The release of a new Marcellus Shale Coalition (MSC) annual workforce survey shows that development of shale has – to the surprise of few – been a boon to the state. Pennsylvania’s unemployment is the lowest that it has been since 2008, and hiring in 2014 could send it even lower. Member companies expect to add to the ranks of shale workers by hiring more than 2,000 new employees in 2014, John M. Augustine III, the community outreach manager, told Rigzone.
Most of the hiring is expected to be within engineering and construction, midstream and pipeline, and operations and maintenance. These new jobs are considered long-term jobs, Augustine said, and a number of them will be in the midstream sector.
As for the breakdown in jobs, more than 25 percent are in engineering and construction, according to the press release. Nearly as many – 23 percent – are in equipment operations, while just over 15 percent are in operations and maintenance. Administration accounts for 8 percent of new hiring, while 7 percent work in land, and 5 percent work in a category covering environmental, health and safety.
While the new jobs were welcomed, the survey makes clear that there are challenges to filling positions:
- Finding qualified talent with knowledge and experience
- Competition for qualified talent
- Finding workers with the willingness to relocate to fill open positions in the Marcellus Shale
The greatest recruiting challenge by far is finding a skilled workforce. Engineering and pipeline engineering are the categories that have the greatest need beyond the talent currently available, with geology, safety and environmental/regulatory workers also in need.

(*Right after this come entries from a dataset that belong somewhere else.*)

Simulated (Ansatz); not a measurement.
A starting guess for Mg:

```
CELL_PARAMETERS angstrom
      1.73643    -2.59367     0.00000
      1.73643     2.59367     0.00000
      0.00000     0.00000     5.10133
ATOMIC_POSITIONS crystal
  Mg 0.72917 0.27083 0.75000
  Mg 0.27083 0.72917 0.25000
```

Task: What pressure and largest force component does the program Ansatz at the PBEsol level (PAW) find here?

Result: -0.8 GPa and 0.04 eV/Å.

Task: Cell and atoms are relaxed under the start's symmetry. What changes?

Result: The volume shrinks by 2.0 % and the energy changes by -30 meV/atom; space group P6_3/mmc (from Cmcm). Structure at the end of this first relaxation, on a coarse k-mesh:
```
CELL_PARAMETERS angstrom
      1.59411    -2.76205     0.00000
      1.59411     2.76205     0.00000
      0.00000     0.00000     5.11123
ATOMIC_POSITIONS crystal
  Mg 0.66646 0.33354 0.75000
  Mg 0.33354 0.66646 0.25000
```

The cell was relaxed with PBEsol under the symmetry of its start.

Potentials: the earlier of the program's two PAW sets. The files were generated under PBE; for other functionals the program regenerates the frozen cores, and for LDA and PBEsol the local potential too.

Most workers recently hired – 83 percent – came from Pennsylvania or other states that contain part of the Marcellus Shale, including Ohio, W. Virginia, New York and Maryland, Augustine said.
“One of the biggest misconceptions is regarding where the jobs are being filled. Currently, more than 60 percent of the jobs are being filled in Pennsylvania, and most of the rest are in adjacent states,” he said.
The survey showed that just over one-fifth of the jobs are being filled by women. Company websites were the most frequently used method of recruiting, followed by career websites, referrals and social media.